The other SI includes all SIBs that are not broadcast in the minimum SI. These SIBs are broadcast periodically or broadcast on demand in response to a request from the UE 100 in the RRC idle state, the RRC inactive state, or the RRC connected state. Note that the other SI may be transmitted to the UE in the RRC connected state by using a dedicated method on the DL-SCH. Other SI includes SIB20.
Scheduling information (SI Scheduling Info) in SIB1 indicates whether other SI is being broadcast. When SIB1 indicates that SIB20 has not been broadcast, the UE 100 that wishes to obtain SIB20 transmits an On-demand SI Request for requesting transmission of SIB20 to the gNB 200 (step S2).
Here, for the UE 100 in the RRC idle state and the RRC inactive state, other SI requests (On-demand SI Request) trigger a random access procedure. In this case, MSG1 (i.e., random access preamble) is used to indicate the requested other SI. When MSG1 is used, the minimum granularity of the request is one SI message (i.e., a set of SIBs) and one RACH preamble and/or PRACH resource can be used to request multiple SI messages.
Note that, when the UE 100 of the RRC connected state is configured by a network, a request for other SI can be transmitted to the network by using a dedicated method (to be specific, by using dedicated signalling via the UL-DCCH). The gNB 200 responds with an RRC Reconfiguration message including the requested SIB. The network determines which requested SIB is to be delivered, either exclusively or by broadcasting.
In step S3, the UE 100 receives SIB20 from the gNB 200 and obtains the configuration information of the MCCH included in SIB20.
In step S4, the UE 100 receives the MCCH from the gNB 200 according to SIB20 of step S3, and obtains the MBS broadcast control information carried on the MCCH.
In step S5, the UE 100 receives the MTCH from the gNB 200 according to the MCCH of step S4, and obtains the MBS broadcast data carried on the MTCH.
The UE 100 (first user equipment) existing in the cell a receives MBS broadcast of the cell a. The UE 100 is assumed to be moving in the direction of the cell b and want to continue receiving the MBS broadcast even in the cell b. In this case, the UE 100 obtains SIB20 from the cell b when switching from the cell a to the cell b (cell reselection or handover), receives the MCCH from the cell b based on corresponding SIB20, and then becomes able to receive the MTCH. For this reason, a problem that the movement of the UE 100 causes MBS reception interruption (service interruption) arises.
Other SI (Other SI) may include SIB20 and the cell b may not broadcast SIB20. When the cell b is not broadcasting SIB20, the UE 100 needs to request SIB20 with an On-demand SI Request (i.e., PRACH or dedicated signaling), which further extends the service interruption time.
The embodiment enables the UE 100 to obtain SIB20 and/or the MCCH (hereinafter also referred to as “SIB20/MCCH”) of the cell b at an earlier stage to reduce the service interruption time.

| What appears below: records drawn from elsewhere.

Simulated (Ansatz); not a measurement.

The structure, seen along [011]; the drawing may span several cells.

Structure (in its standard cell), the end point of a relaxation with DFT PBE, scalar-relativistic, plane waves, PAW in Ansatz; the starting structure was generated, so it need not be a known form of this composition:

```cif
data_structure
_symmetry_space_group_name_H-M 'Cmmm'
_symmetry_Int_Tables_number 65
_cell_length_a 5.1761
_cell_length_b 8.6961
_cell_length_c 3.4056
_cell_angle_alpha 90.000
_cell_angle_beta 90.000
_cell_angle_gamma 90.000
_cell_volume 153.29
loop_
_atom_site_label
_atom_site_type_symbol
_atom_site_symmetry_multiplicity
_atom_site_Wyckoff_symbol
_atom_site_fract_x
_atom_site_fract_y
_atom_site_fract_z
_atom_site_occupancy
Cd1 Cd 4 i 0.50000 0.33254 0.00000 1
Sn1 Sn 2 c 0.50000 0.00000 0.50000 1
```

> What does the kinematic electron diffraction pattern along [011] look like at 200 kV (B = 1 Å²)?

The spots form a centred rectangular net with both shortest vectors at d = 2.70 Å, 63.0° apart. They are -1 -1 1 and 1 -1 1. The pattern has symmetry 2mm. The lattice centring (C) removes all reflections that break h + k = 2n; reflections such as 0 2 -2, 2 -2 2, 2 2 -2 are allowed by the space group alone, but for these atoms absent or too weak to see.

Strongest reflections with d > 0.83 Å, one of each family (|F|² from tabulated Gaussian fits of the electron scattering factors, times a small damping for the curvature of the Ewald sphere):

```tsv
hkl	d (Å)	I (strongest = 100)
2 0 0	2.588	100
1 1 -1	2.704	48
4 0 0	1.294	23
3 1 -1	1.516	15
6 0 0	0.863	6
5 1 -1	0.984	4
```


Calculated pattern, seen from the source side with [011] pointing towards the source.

To be more specific, a UE 100a existing in the cell a transmits a request signal for requesting provision of broadcast control information to be broadcast in the cell b adjacent to the cell a to a predetermined apparatus. The predetermined apparatus is another UE 100 (second user equipment) existing in the cell b, a gNB 200a managing the cell a, or a gNB 200b managing the cell b. Thus, the UE 100a can obtain the broadcast control information directly or indirectly from the gNB 200b while existing in the cell a.
The broadcast control information includes on-demand system information (i.e., other SI) that is broadcast in response to a request from the UE 100. In an embodiment, the broadcast control information includes a message transmitted on the MCCH of the cell b (MBS broadcast control information) and/or a system information block indicating the configuration of the MCCH (i.e., SIB20).
A first operation pattern of the mobile communication system 1 according to an embodiment will be described.
In the first operation pattern, the predetermined apparatus is another UE 100b (second user equipment) existing in the cell b. The UE 100a (first user equipment) transmits a request signal for requesting provision of the broadcast control information to be broadcast in the cell b to the UE 100b on sidelink. In the first operation pattern, the request signal is a transfer request message for requesting transfer of the broadcast control information.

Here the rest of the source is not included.